Spongebob, Dora and Diego make an impressive appearance in a decision, lodged on Monday, by the Presiding Judge of the District Court of The Hague (Mr G.R.B. van Peursem) in summary proceedings, between Viacom International Inc. (MTV) and Vadobag, a family owned Dutch company, established 121 years ago, originally as a bag producer and trader but at present also active in the production of merchandise (see here). Vadobag produces a wide variety of bags for an even wider variety of labels, such as Ajax, Mickey Mouse and the Beatles, to name a few). Also included are stationery articles, for example notebooks, cases, ring binders and diaries. The Vadobag business is operated through separate but linked legal entities (Vadobag B.V., Vadobag Special Products B.V. and H + L Creations B.V.).

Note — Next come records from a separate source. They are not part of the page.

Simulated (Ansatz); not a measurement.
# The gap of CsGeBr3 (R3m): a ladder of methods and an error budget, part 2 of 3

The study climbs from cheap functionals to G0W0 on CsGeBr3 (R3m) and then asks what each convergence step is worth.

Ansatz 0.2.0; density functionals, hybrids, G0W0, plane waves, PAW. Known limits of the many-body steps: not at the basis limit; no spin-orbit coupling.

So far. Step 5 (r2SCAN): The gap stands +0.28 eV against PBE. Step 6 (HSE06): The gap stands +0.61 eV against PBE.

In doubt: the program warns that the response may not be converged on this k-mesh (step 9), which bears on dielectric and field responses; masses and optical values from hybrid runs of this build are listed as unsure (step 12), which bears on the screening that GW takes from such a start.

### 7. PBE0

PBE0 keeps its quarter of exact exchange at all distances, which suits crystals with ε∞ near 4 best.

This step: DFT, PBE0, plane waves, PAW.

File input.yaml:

Spongebob, Dora and Diego are leading characters in cartoons, broadcast in the Netherlands and elsewhere in Europe on Nickelodeon, a television channel operated by MTV, owned by Viacom International Inc. Viacom holds an extensive portfolio of trade mark registrations with regard to these characters. Spongebob, Dora and Diego are protected by word marks and by figurative marks in which their names are included as a word element. Several trade mark registrations cover the Community and the Benelux, which reveal quite a variety of classes, that seems to reflect a hotchpotch of products, for example pens, household textile articles, stationery, clothing, headgear, knapsacks, games and playthings.
MTV entered into non-exclusive merchandise agreements governed by the laws of the state New York through a choice of law clause and with a choice of forum for the Courts of New York - for the Benelux with H+L concerning (Nickelodeon) Spongebob (Squarepants) and Dora (The Explorer). The Spongebob agreement expired on 31 October 2007 and the Dora agreement expired on 28 February 2008. The parties also entered into a non-exclusive merchandise agreement - based on a so called 'deal memo' - concerning (Go) Diego (Go), an agreement that expires on 31 March 2008.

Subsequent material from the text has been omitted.